CaFIS replaces the Intensive Family Support Service (IFSS). IFSS has been redesigned and recommissioned as CaFIS in response to the recommendations of the Productivity Commission in its 2020 report Expenditure on Children in the Northern Territory and an evaluation of IFSS conducted in 2019. As part of this work, the Australian and Northern Territory Governments have worked together to align CaFIS with similar services provided by the Northern Territory Government, reduce service coverage duplication and enhance coordination between services.
CaFIS provides services that build on the strengths of families and communities to care for children in their culture. It supports parents and family members to develop their confidence and capability to bring children up strong, support co-ordinated services to meet the needs of families and address areas of concern that impact on children’s safety and wellbeing.
Who benefits from CaFIS?
CaFIS provides support to children or young people aged 0-18 years and their families.
How is CaFIS delivered?
CaFIS services are delivered in identified communities of need across the six regions of the Northern Territory and a small number of communities in the APY Lands in South Australia.
CaFIS providers offer evidence-informed locally adapted, trauma-informed and culturally appropriate services tailored to meet the individual needs of children and their families. CaFIS acknowledges that the broad concept of parenting and caring includes extended families and kinship systems and respects Indigenous concepts of childhood, family and community whilst focussing on the best interests of the child.
CaFIS Operational Guidelines assist CaFIS providers to work in a consistent, coordinated and cooperative way. The guidelines outline the key elements of service delivery and seek to clarify policy and process questions that may arise during the delivery of the CaFIS activity. In the coming months CaFIS providers will be consulted and asked to provide feedback on the guidelines. Providers’ feedback will be incorporated in to an updated version of the guidelines.
Resources for providers
As part of the roll-out of the CaFIS program and onboarding of CaFIS providers, the department engaged Pricewaterhouse Coopers Indigenous Consulting (PIC) to develop a set of capacity-building tools to assist CaFIS providers with the new program and embed good practice considerations into the way the services are delivered. These tools are not extra requirements under service providers grant agreements. The resources can be used as needed and are available here:
Activity Work Plans
CaFIS grant agreements include requirements for Activity Work Plans (AWPs). These requirements are listed in the reporting milestones table of new grant agreements. The AWP template is available here:
- Critical Incident Report
- CaFIS Draft Commonwealth Individualised Grant Agreement
- CaFIS Commonwealth Terms and Conditions
- CaFIS Commonwealth Supplementary Terms and Conditions
- CaFIS Pathway to outcomes
Evaluation of IFSS
The Department of Social Services engaged Social Compass to undertake an independent evaluation of IFSS. Social Compass evaluated the appropriateness, efficiency and effectiveness of the program. The review ran from late 2018 to early 2020.
The evaluation, alongside the recommendations from the Productivity Commission 2020 Report into the Expenditure on Children in the Northern Territory, helped inform the development of CaFIS.
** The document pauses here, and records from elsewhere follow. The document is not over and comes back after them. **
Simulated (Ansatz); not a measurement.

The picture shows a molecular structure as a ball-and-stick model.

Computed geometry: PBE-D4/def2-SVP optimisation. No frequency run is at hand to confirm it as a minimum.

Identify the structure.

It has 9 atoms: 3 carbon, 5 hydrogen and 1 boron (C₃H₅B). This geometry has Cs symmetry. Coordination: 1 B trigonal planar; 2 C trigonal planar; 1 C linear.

- Evaluation of the Intensive Family Support Services
- The Department’s response to the Evaluation of the Intensive Family Support Services
Children and Parenting Support (CaPS)
Children and Parenting Support (CaPS) services provide early intervention and prevention support to children and their families across Australia. Services seek to identify issues such as risk of neglect or abuse within families, and provide interventions or appropriate referral(s) before these issues escalate.
Early intervention and prevention strategies aim to influence children’s and families’ behaviours to reduce the risks of an emerging issue. A key component of early intervention and prevention is to increase protective factors to enable children and families to be resilient when issues arise.
Who will benefit from CaPS services?
CaPS services help improve children’s wellbeing and development by providing a range of services including supported playgroups and school readiness programs, and increasing the capacity of parents, carers, and grandparent carers. Building the capacity of parents and carers through services such as parenting skills courses and peer support groups contributes directly to improvements in children’s wellbeing and development, and increases protective factors that enable children and families to be resilient when issues arise.
How are CaPS services delivered?
CaPS services are delivered by community and charitable organisations through face-to-face, online and other modes in identified areas of need across Australia.
This includes eight specialised CaPS services to support families and children experiencing the impacts of alcohol and other drug misuse, one in each state and territory. These specialised services use a prevention and early intervention family support approach to deal with the impacts of substance misuse problems, through integrated, long-term and intensive support.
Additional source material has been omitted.